1. If you change the common denominator, you change the result.

We all know the adage, "insanity is doing the same thing over and over again and expecting different results."  The "fix," then, is to do things differently.  A person wishing to overcome problems, or even problem people, in his or her life needs to change himself and his own attitudes.  We are the common denominator in our own lives.  If we change, then everything "above the line" (the numerator in math terms) must change as a result.

People planning on voting once again for Obama expecting different results for America -- e.g., more jobs, economic growth, racial unity, among other things -- are, sadly, "politically insane."  The common denominator must change in order to even begin to see different and hopefully better results.

2. Life works more like a Rube Goldberg contraption than a row of falling dominoes.

Many believe that their actions work like dominoes.  You topple the first domino, and all the rest fall in order.  What actually happens many times, however, is that the actions we take, the way we live life, really affect future results more in line with a Rube Goldberg contraption.  Instead of things falling domino-style in precise order -- A into B into C into D, et cetera -- life is more like A hitting G falling onto C popping up H accelerating M...all the way to Z.  We start the ball rolling, so to speak, and through many unseen and even quirky circumstances, incredible results materialize.

The important thing here is that we don't always see the flow of our labors.  Nor do we always know the part we play in the lives of others.  We could be huge or very small.  And our very small role may be crucial to keep the machine on track.  The most important thing is to set out making "A" noble and true, so that we may eventually find ourselves at "Z" through (dare I say) "miraculous" ways.

Setting America on the right course means staying true to the fundamental principles of the Founding Fathers.  Expecting a domino effect may leave us disappointed.  But through a force "behind the scenes," we may someday (and, hopefully, soon) see a glorious end result: the Constitution re-established as the law and inspiration of the land.

3. If "truth is relative," it follows that it is also changeable.

People on the left believe that they know what is true and right and good -- even if what's true-right-good over time does a complete one-eighty.

Progressives like to play fast and loose with the truth, so what ends up happening many times is that they find themselves supporting the exact opposite idea from what they championed decades previously.

Consider the evolution of marriage in the eyes of the left.  In the late '60s, it was all about "free love" instead of marriage, because marriage was a form of male domination imposed by a patriarchal society.  Weddings put women in shackles.  Society was told to loosen the chains on women, and everyone was encouraged to live together, as opposed to being "joined in unholy wedlock."

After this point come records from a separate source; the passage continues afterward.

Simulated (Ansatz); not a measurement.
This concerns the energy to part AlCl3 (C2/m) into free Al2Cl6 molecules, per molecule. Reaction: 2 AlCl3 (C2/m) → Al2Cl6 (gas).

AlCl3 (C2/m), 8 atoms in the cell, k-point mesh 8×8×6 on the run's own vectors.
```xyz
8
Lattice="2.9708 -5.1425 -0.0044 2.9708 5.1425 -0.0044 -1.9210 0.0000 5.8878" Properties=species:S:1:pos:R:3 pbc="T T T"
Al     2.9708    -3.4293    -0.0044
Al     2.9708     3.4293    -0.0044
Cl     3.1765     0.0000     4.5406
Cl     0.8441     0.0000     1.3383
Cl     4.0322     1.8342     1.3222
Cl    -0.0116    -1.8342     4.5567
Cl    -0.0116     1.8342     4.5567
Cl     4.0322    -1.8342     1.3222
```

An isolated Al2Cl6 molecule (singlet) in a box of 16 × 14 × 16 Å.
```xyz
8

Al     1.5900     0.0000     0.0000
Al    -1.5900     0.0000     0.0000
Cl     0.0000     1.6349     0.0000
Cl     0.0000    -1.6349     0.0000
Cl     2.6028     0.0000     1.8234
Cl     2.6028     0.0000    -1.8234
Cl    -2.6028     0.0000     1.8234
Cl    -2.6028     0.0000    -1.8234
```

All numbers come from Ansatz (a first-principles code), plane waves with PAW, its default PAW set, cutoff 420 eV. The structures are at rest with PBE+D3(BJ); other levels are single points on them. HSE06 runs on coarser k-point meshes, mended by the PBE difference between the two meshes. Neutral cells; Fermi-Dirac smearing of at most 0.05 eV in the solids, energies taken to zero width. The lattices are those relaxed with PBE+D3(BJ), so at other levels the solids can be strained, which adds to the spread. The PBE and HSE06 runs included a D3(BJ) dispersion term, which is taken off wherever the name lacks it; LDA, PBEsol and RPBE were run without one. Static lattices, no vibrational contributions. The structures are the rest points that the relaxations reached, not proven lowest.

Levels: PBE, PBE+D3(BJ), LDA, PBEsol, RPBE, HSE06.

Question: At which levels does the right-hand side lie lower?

Today, marriage is so wonderful that everyone must be allowed to get married.  Civil unions for gays?  Not good enough.

In the realm of racial harmony, Dr. Martin Luther King urged us to base our opinions of people on "the content of their character."  With the election of 2008, that concept was tossed out the window.  It was "color of skin" that mattered.  People declared with pride that they were going to "make history by voting for the first African-American president."

Why, even the church has thrown in with more and more liberal "truth" as each year blows off the calendar.  What used to be "Jesus is the answer" has been replaced with "Who really knows what Truth is?"  And this particular "relevancy" shift is potentially the most dangerous twist in the "look" of America today.

The foundational truths of our individual lives, as well as the life of a nation, determine where we are headed.

So, just how will we answer the "How do I look" question of America come November 6?

Every once in a while, America has to be like Steve McQueen in that scene from the 1973 film Papillon, where he sticks his head through his prison bars and asks, "How do I look?"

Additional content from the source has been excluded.